Tuesday, August 26, 2014

Raspberry-Lemon Shrub

Summer is coming to an end. Well, supposedly. It was over 90 degrees today, so it doesn't really feel like it. Soon enough, though, all those tasty fruits of summer will be less abundant. Let's get at them while they're still everywhere and so so good.

Shrubs are awesome. They're fermented fruit, vinegar, and sugar. So easy to make and great with sparkling water – or in cocktails, if you're in the mood.
Go enjoy the last bits of summer! Sit on a porch and sip this.

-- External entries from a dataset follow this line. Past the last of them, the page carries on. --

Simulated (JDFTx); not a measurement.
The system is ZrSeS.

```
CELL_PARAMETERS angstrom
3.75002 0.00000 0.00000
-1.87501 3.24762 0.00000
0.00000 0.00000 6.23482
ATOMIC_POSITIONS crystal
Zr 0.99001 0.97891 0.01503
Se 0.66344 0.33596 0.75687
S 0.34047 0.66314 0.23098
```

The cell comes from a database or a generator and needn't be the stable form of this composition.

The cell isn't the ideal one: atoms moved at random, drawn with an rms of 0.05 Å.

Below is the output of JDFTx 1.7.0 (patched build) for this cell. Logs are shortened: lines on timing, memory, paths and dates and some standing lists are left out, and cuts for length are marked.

Raspberry-Lemon Shrub via Reclaiming Provinical:

Yield: approx. 2 cups syrup

2 c. raspberries
Zest of 1 lemon
10 black peppercorns, slightly crushed
1½ c. sugar
1 c. white wine vinegar
1 c. apple cider vinegar

Combine raspberries, lemon zest, peppercorns, and sugar in a bowl or jar, stirring to evenly coat the fruit. Allow mixture to sit for around 1 hour, then crush until everything is nice and broken up. I used a potato masher. Cover and let sit for 24 hours. At room temperature is fine, but feel free to stick it in the fridge too.

After 24 hours, mash the mixture again, trying to crush the fruit as much as possible. Let it sit for another 24 hours.

Add the vinegars and stir well. Store at room temperature for 7–9 days, giving it a good stir each day. When finished, pour the mixture through a cheesecloth-lined sieve, then transfer to a clean jar or container. Store syrup in the fridge.
For drinks, add 1 part syrup to 2.5–3 parts sparkling water or mix it in with your favorite cocktail. I think this would make for a killer Moscow mule.